A parity-preserving subset $\{\alpha_1,\cdots, \alpha_k\}$ of $\{1,\cdots, n\}$ satisfies that $\alpha_i \cong i \mod 2$ and $\alpha_i < \alpha_{i+1}\forall i.$ Let $p_n$ be the number of parity-preserving subsets of $\{1,\cdots, n\}, n\geq 0.$ Let $P_n$ be the set of parity-preserving subsets of $\{1,\cdots, n\}$ and $D_n$ be the set of differences of $\{1,\cdots, n\},$ whose elements are the ordered pairs of the differences between consecutive elements that start with the first element of the subset. Let $\{\alpha_1,\cdots, \alpha_k\} := \sigma$ be a parity-preserving subset. Define $d(\sigma) := (\alpha_1,\alpha_2-\alpha_1,\cdots, \alpha_k - \alpha_{k-1}).$ Then $d^{-1}(\alpha_1,\alpha_2,\cdots, \alpha_k) = \{\alpha_1, \alpha_1 + \alpha_2,\cdots, \alpha_1 + \alpha_2+\cdots \alpha_k\}.$ This is called the difference-partial sum bijection. Show that $\sum_{n\geq 0} a_nx^n = \dfrac{1+x}{1-x-x^2}$ using the difference-partial sum bijection. Let $b_n$ denote the number of subsets of $\{1,\cdots, n\}$ without consecutive elements. Show that $\sum_{n\geq 0} b_nx^n = \sum_{n\geq 0} a_nx^n$ using the difference-partial sum bijection.

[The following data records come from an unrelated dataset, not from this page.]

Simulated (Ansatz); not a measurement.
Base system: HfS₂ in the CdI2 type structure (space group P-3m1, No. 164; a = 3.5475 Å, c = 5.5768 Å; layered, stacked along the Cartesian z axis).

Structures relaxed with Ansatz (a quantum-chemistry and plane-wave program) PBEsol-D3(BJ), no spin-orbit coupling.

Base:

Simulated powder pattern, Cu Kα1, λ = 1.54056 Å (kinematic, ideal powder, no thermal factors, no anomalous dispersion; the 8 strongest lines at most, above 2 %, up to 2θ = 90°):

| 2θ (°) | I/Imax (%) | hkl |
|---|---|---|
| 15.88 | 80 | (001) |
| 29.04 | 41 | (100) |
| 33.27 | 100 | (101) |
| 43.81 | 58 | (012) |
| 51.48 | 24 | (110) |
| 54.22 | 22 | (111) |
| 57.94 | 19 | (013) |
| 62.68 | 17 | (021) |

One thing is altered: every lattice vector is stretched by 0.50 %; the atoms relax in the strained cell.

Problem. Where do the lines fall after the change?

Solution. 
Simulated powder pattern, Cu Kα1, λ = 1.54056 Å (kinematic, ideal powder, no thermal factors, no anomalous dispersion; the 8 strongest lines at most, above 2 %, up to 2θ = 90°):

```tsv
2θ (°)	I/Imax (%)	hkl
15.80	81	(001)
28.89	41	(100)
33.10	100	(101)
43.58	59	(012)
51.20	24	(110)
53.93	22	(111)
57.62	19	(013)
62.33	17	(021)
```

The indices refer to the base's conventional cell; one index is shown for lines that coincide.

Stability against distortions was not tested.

The two equalities should be similar to show. Given an element in $B_n$ (i.e. a subset of $\{1,\cdots, n\}$ without any consecutive elements), the difference vectors are either empty vectors or they start with a positive integer. Each subsequent difference should be at least $2$, resulting in the series $\dfrac{\frac{x}{1-x}}{1-\frac{x^2}{1-x}} = \frac{x}{1-x-x^2},$ but this is not equal to $\frac{1+x}{1-x-x^2}.$ Similarly, given an element in $P_n$, the differences are always odd (due to differing parities), which gives the series $\dfrac{\frac{x}{1-x^2}}{1-\frac{x}{1-x^2}} = \dfrac{x}{1-x-x^2},$ which is also incorrect.
What am I doing wrong? How can I account for the fact that empty sets are elements in $A_n$ and $B_n$ for all $n$ in my generating functions?
If there was only one error in your solutions, it would be easy to spot, but there are actually two issues compounding one another that make it hard to find the mistake in your solution.
I will start by addressing the $b_n$ case. Your approach misses the empty subset, which obviously has no consecutive elements, however, this alone is not enough to fix the answer. Adding 1 to our generating function to account for the empty set gives $\frac{1-x^2}{1-x-x^2}$. The second error is that your approach finds the number of these subsets with maximal element n, while actually we don't care what value the biggest element is exactly, just that the biggest element is less than or equal to n. To fix this, we multiply by $\frac{1}{1-x}$ to form a partial sum of the elements, which gives the correct generating function, $\frac{1+x}{1-x-x^2}$.
As for your $p_n$ case, it is almost identical. We add in the empty subset to get $\frac{1-x^2}{1-x-x^2}$, then make sure we just bound the maximal element instead of forcing it by making a partial sum by multiplying by $\frac{1}{1-x}$, and we get the correct generating function, $\frac{1+x}{1-x-x^2}$.